Oct 2, 2013, 2:52pm HST Updated: Oct 2, 2013, 4:22pm HST
Duane Shimogawa | Reporter- Pacific Business News
The head of The Howard Hughes Corp., one of the bigger private developers of Honolulu’s Kakaako neighborhood, said Wednesday that the company is determining what the best and right mix is for its second phase of its $7.5 billion Ward Village master plan.
“Some will be dependent on retail tenants,” said David Weinreb, CEO of the Dallas-based developer. “There will be a feeling of a community and of a village.”
Weinreb, who was in Waikiki for Hawaii Business Magazine’s event honoring the top 250 businesses in Hawaii. presented by First Hawaiian Bank, spoke to a small group of Honolulu media members after the event and made it known that although there are a number of areas to develop in Hawaii, his firm is solely focused on Kakaako and committed to Honolulu.
“[We plan on] building a base here to go beyond us,” he said.
Weinreb, who comes to Hawaii every three to four weeks, even intends on purchasing one of the more than 4,000 units planned in its Ward Village master plan.

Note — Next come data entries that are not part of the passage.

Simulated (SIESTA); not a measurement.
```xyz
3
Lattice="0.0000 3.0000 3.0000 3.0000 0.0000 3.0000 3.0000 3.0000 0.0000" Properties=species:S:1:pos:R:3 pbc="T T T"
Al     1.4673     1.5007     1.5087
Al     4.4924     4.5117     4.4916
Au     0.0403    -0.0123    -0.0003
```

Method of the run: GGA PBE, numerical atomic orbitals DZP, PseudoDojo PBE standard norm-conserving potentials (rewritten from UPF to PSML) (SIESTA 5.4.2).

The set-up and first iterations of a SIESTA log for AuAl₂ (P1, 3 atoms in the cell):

In August, the Howard Hughes Corp. (NYSE: HHC) got the green light from the Hawaii Community Development Authority, the state agency charged with overseeing the redevelopment of Kakaako, for two of its mixed-use condominium towers at Ward Village, the first phase of its master plan for the area.
This first phase includes 900 residential units as well as a mostly affordable residential tower at 404 Ward Ave., which also received HCDA approval.
Sales for the first phase of the Ward Village residential projects will be starting soon.